An alternate approach to the Colorado River problem
PAGE, Ariz. (KKCO) - If you’ve lived anywhere in the western US, chances are you used power generated by hydroelectric dams along the Colorado River.
Hydropower accounts for more than 22 percent of all electricity generated in the western region, but the ongoing drought will shut down the Glen Canyon Dam at Lake Powell unless action is taken to save it.
Even after an above-average season of snowfall, the water levels at Lake Powell are only expected to rise about six percent. A drop in the bucket against the driest period in over a thousand years.
Water levels have dropped so low that turbines in the dam could soon be left high and dry, rendering them useless. The Bureau of Reclamation proposed digging new tunnels around the dam to restore the flow of the river, then moving the turbines down to ground level.

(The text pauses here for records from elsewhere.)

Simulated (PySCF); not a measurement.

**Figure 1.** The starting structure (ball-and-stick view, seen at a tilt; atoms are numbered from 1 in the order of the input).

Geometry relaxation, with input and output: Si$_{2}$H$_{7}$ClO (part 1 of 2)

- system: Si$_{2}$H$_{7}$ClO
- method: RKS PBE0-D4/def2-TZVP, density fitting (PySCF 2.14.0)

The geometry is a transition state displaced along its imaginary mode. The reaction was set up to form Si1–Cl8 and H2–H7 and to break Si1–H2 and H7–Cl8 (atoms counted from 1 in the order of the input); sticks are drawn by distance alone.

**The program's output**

Gary Wockner, a member of the non-profit group Save the Colorado, says the plan would effectively bypass the dam and keep the reservoir permanently low and unable to fill.
“It makes no sense to manage the entire Colorado River system to generate electricity because you can generate electricity in all sorts of other ways,” said Wockner. His organization supports a different approach.
“So we actually think they should decommission the dam and tear it down rather than trying to drill massive holes in it using this sort of Hail Mary approach to keep the turbines spinning to create hydropower.”
Wockner said there will never again be enough water in the Colorado River system to support two dams. The idea is that if the Glen Canyon Dam is eliminated, it could prop up Lake Mead at the cost of draining Lake Powell.
He says that would allow the water levels behind the Hoover dam to build while also bringing dramatic improvements to the overall health of the Colorado River system.
“So there’s a huge opportunity here to right some historic environmental wrongs and perhaps make more logical sense about how we manage the entire river system,” said Wockner.
The Glen Canyon Dam bypass plan is just one of many solutions the Bureau of Reclamation has proposed to save the power plant, but no projects are close to being approved.